Also in 1962, Jane Morgan, the most uncompromisingly STRAIGHT singer I've ever heard, made an album for Kapp "What now my love" which was arranged (and maybe produced?) by Burt Bacharach. I bought this purely on the strength of Bacharach's name. It was interesting. Jane really had the wrong kind of voice and approach for Bacharach/David songs. But she did do a decent version of "Waiting for Charile to come home" (not fair to compare Morgan with James) and the album as a whole was very interesting with (I think I remember) songs like "Here's that rainy day" and "It never entered my mind". I suspect the musicians on board might get a good bit more than I did out of this album.

MG

  • 5 years later...
Posted

Upping this for this

No Scepter, , not Hal David, not released until last year, and not even a "great song", at least in the "pop" sense. But geez...that's some convoluted shit right there, yet it almost, almost comes together. If it had...holy shit.

I dig the lyrics too, how it starts out like it's going to be "Guess Who I Saw Today?" and then shifts the perspective a full 180.
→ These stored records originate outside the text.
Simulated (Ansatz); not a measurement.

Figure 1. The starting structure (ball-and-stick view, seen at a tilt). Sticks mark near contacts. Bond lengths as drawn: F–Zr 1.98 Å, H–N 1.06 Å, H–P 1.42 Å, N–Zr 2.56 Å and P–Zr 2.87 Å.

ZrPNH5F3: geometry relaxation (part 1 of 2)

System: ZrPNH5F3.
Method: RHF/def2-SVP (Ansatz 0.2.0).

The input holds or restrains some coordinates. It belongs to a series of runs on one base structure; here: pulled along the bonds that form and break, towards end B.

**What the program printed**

I'll take a "failure" like this any day. Soooo close...and shows how tight the rope was on their earlier work. Sounds like somebody/everybody looked down for a moment too long and then, well, you know.

Posted

I used to play with a pianist/arranger, Mike Alterman, who was DW's manager and accompanist just before she hit it big.

She left him for Burt and Hal, and the rest is history.

Mike was the pianist with Woody Herman on the "East Meets West" LP, and spent eight traumatizing months on the road with Chet Baker back in the 60s.